Tuesday, November 01, 2005

Random Book Report

Last night I finished the book, The Day I Became an Autodidact, by Kendall Hailey. You can tell it was written by someone who was still in her teen years. – I was alternately impressed by it and incredibly annoyed by it. I mean, it is an amazing luxury to have two parents who will allow you to finish high school a year early, and then let you spend several years just reading whatever books you want . . . after week 3 of being at home, my Dad would have ordered me to get off my lazy butt and get a job if I wasn’t going to school. It also is incredibly uncommon to have a well-to-do playwright and a famous author as parents who can indulge said autodidact-ism. Ms. Hailey’s voice sounded like someone very well-educated, extremely privileged, and quite na├»ve. She had a lot of good to say, and I think it would be great reading for a teen or anyone who doesn’t quite know what to do with themselves.

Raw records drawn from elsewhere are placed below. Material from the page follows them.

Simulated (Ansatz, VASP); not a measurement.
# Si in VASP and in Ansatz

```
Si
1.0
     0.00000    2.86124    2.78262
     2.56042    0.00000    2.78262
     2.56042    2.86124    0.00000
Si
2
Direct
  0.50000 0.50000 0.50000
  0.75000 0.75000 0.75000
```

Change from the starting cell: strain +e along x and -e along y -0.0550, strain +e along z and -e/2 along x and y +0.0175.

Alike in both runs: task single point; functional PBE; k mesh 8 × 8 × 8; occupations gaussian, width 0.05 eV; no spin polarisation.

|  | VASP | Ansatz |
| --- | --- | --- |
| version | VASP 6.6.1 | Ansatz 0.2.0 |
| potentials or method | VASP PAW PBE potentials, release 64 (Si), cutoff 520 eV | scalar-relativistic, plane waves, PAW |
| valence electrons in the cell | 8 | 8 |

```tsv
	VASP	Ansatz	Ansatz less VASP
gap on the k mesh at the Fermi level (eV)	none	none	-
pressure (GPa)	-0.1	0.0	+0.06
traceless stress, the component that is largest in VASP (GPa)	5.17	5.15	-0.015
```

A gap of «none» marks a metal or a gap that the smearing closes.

A friend of mine recommended it and said the book changed his life. I need to ask him how old he was when he started it . . . and it what way did it change him? It does make a compelling case to read all of the classics and anything else you can get your hands on – that to truly educate yourself you don’t need to sit in a classroom – but at the same time, I was taken aback at how Ms. Hailey basically made herself a hermit – disconnected a great deal from the outside world, except for interacting with her family and her dad’s playwriting group. Her old school friends write her letters and share a lot of what is going on in their lives at college and elsewhere, and it seems that she feels above the fray – like she’s glad not to be sullied by getting these tacky life experiences. People are actually out interacting with life and she is only still sitting in her room observing it, living through others’ writings.

You can’t educate yourself by just sitting and reading and observing, you have to actually go out and get your hands dirty and heart broken . . . You need to walk down different paths and see which one fits you best . . . Ms. Hailey may have learned a lot intellectually, but did she ever learn what it means to be an individual in the world, making her own way, figuring out her place in it? That is the story I’d really like to read – how did she find real life, once she left her parents’ house?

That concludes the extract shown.